That New York City sits in one of the worst chokepoints in the nation's power grid might come as no surprise to anyone aware of the blackouts and brownouts that have lately bedeviled the Big Apple.

But the declaration of that simple fact by the U.S. Department of Energy yesterday could have dramatic implications in the fight over New York Regional Interconnect's controversial power line project.

The assertion, which came as part of a national study of electric transmission bottlenecks, carries NYRI one step closer to winning new federal powers to bypass state regulators and, among other things, seize property by eminent domain.

The DOE's report, ordered by last year's landmark Energy Policy Act, cites numerous trouble spots in the country's power grid, including New England, southern Arizona and the San Francisco Bay area.

But the agency said Southern California and the Atlantic Coast between New York City and Washington, D.C., suffer by far from the nation's worst electric transmission bottlenecks. Those areas will likely become the proving grounds for new federal laws to ease construction of major power lines.

"We feel the need to act immediately on those areas of greatest concern," said Kevin Kolevar, director of DOE's Office of Electricity Delivery and Energy Reliability.

The goal is to get electricity from rural inland areas, where it's more plentiful, to the coastal areas where it's not. That's what NYRI proposes to do with its 1,200-megawatt power line, which would stretch from outside Utica to New Windsor.

Yesterday's report advances the company's pursuit of new powers laid out in the Energy Policy Act, which would allow it to bypass Albany and seek approval in Washington. There, it would presumably be less vulnerable to local opposition.

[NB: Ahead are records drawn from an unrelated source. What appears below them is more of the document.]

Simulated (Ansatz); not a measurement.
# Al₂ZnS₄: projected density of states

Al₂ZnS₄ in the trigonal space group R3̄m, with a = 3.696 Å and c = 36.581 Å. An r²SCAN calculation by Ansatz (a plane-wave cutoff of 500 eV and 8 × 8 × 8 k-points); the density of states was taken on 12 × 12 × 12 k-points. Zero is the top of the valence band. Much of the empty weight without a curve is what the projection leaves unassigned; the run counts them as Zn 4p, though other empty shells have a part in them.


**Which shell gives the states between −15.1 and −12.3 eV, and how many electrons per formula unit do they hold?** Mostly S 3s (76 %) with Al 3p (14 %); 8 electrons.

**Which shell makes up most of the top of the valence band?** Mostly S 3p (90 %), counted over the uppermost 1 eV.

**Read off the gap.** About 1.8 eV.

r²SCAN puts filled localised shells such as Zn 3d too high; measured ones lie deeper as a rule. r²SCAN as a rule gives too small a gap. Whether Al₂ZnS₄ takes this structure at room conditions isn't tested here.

A NYRI spokesman passed up a chance to comment on the DOE report, saying only that the company would continue seeking state approval.

Now, federal officials will take up the question of whether NYRI offers the best way to secure the region's energy grid.

Meanwhile, the project's opponents will argue that the road to reliable energy does not run over the farms and forests of upstate New York. Opponents vowed to lobby federal officials to dismiss the 190-mile power line as a solution to the East Coast's energy woes.

"The federal energy policy shouldn't be to raise our electric rates and blight our lands so that other areas can have cheaper power," said Langdon Chapman, counsel to state Sen. John Bonacic, R-C-Mount Hope. "That's just bad policy."